Home Books The Hole: by Hiroko Oyamada (Translated by David Boyd)

The Hole: by Hiroko Oyamada (Translated by David Boyd)

You can see a lot from a hole. Or maybe you can see nothing at all. In Hiroko Oyamada’s second novel, The Hole, it’s difficult to tell if you’re seeing something extra or nothing. Oyamada situates the story in the most normal of settings – a regular family in a small town – with the most normal of occurrences – running errands, planning with the in-laws and meeting the neighbors. Every bit of the novel, though, feels eerily out of alignment. Something creepy happens just behind the curtain, but neither the reader nor the protagonist can ever quite see it, or even be certain if it truly happens. The book, with virtually no serious crisis, manages to be unsettling by blurring the border between the normal and the uncanny.

The novel follows Asa, who moves with her husband after his job transfer. The couple moves in next to his family. Asa’s mother-in-law in particular makes her feel welcome, but the general dislocation comes through in understated ways. She leaves her temporary job in the city, itself no great loss, but still a source of pride and activity. The rural landscape feels alien, and her uncertainty in this new environment creates much of the unease of the book.

The true unease, though, comes from the limitations of her domesticity. With the absence of paid work outside the home, Asa falls into a fuzzy state of wandering. Part of the condition arises internally. Asa struggles to figure out where to put her possessions on move-in day, as if in a state of drugged enervation. She finds herself lost, saying, “I felt as though we’d moved someplace far away [but] We hadn’t even left the prefecture.” The small geographic change and larger cultural one opens up a fissure to her own aimlessness.

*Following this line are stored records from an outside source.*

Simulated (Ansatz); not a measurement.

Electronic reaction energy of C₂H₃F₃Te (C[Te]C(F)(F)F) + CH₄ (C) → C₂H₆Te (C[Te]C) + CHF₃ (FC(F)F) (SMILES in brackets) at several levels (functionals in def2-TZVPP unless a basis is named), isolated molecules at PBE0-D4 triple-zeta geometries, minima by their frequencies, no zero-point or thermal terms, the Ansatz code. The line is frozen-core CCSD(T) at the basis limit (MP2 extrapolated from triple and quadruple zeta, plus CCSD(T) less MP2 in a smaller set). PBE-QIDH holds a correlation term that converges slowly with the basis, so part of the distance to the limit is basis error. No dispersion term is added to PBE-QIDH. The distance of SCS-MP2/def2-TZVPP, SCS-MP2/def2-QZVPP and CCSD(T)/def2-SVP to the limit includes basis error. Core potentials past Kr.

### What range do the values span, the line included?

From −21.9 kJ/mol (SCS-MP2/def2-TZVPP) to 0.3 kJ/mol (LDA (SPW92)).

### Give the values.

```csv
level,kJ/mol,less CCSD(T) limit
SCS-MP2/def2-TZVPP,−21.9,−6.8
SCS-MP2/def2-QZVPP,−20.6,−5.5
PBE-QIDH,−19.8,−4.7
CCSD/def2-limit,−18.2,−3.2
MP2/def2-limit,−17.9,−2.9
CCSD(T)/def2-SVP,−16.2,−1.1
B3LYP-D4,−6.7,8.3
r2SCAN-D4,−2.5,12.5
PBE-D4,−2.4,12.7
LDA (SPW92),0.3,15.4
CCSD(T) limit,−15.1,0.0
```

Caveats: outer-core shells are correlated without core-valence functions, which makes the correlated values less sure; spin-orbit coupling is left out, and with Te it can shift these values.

Oyamada doesn’t limit the book to a character study; instead, she highlights the external strictures imposed by a woman’s life at home. The staleness oppresses. Silence leads to headaches, but cicadas become indicative of rural emptiness. Asa takes care of food and cleaning and says that “after that, I didn’t have anything to do. Living the dream? Really?” She quickly tires of her new routine, and her lack of fit becomes apparent. Her caring mother-in-law rolls over her when Asa doesn’t make decisions quickly enough. A neighbor refers to her only as “the bride.” Her identity reduces to her connection to her husband and his family, a simple bit of utility.

By the time Asa falls into the titular hole, Oyamada could have set us up for an overbearing metaphor. She never gives in to easy explanations, though. The hole itself is more a mild inconvenience than anything, but at the same time it lies at the heart of a deep mystery. Asa fell in while following some strange animal, and while it certainly appears to be magical or at cryptozoological, we can’t be certain that Asa isn’t just really bad at animal identification (her attempts at description border on the comical). Her tedious life now leads to a string of mysteries, but they all seem both supernatural and utterly part of the quotidian. Oyamada’s greatest strength lies in keeping readers feeling discomfited without every going anywhere truly frightening in the usual sense.

That disconnect makes for a fine literary achievement. Something – always just out of view – disturbs an entire world, but the whole narrative shudders not at mysterious creatures or secret family members but at the banality of life. The hole represents Asa’s plight, but it’s also easily surmounted and passes like a fleeting postmodern signifier. Oyamada simultaneously takes on big elements of culture like gender roles and family dynamics (and even corporate structures in a light aside), and yet she never directly addresses any of these. She writes a mystery with no puzzle, a piece of magical realism with no supernaturalism. Everything in her world sits just a little off, so we’re never scared but we sense the dislocation always inherent in the world (it’s just more visible at certain times, like when you fall in a hole). The novel becomes a commentary that offers its best insights through teases and impressions, and only Oyamada’s calm assurance as a writer gives us the stability we need.

The novel becomes a commentary that offers its best insights through teases and impressions, and only Oyamada's calm assurance as a writer gives us the stability we need.